No one is sure whether Erdogan directly ordered the arrests or if he’s merely gone along with overzealous prosecutors whose investigations happened to suit his political aims. What’s certain is that he has repeatedly defended the Ergenekon indictments, denouncing the international “smear campaign” against the press crackdown, and insisting that any journalists currently in jail were guilty either of conspiring against the government or of having links to the Kurdish rebels.

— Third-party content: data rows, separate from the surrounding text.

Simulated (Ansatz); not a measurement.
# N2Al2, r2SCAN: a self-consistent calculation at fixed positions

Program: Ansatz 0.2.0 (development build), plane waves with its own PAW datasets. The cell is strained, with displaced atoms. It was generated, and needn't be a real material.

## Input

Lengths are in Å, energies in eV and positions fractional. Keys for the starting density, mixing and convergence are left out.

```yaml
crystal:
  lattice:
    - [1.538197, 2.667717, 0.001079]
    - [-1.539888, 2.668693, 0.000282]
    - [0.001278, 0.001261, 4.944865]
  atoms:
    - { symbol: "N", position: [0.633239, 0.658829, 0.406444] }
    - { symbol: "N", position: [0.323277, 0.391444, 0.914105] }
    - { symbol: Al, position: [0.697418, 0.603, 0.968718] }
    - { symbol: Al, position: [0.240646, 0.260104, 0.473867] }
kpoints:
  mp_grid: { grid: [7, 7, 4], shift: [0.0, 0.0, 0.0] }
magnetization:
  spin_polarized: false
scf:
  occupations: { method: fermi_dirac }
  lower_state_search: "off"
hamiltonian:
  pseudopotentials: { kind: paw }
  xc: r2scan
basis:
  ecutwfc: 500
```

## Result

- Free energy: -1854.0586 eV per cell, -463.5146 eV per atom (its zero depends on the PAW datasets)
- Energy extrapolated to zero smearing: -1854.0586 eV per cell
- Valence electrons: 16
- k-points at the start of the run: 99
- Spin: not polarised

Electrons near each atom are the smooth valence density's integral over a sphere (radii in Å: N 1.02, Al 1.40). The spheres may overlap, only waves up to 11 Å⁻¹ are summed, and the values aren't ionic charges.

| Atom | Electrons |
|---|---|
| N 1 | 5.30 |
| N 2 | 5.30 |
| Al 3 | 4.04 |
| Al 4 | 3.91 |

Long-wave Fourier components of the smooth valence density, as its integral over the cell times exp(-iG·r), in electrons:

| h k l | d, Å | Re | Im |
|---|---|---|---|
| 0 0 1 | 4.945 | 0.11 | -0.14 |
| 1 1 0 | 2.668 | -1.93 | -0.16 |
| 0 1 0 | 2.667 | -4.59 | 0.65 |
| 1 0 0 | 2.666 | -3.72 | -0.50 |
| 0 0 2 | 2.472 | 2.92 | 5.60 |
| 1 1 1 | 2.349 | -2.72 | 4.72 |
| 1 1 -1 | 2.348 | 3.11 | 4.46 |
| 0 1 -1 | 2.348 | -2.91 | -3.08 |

In early February prosecutors even turned on the government itself. One of the special prosecutors summoned Erdogan’s protégé, Hakan Fidan, the head of Turkey’s National Intelligence Organization (known by its Turkish initials, MIT), for questioning on suspicion of having conducted “treasonous” talks with PKK representatives. Arrest-on-sight orders were issued for former MIT chief Emre Taner and several other retired top spooks. In fact, the MIT had been talking to the rebels—on orders from Erdogan, who is openly trying to resolve the 40-year struggle between Ankara and the Kurds. “Clearly some elements within the prosecutor’s office want to stop that,” says veteran Turkey watcher Grenville Byford. “Such people believe that any compromise with the PKK is tantamount to treason.”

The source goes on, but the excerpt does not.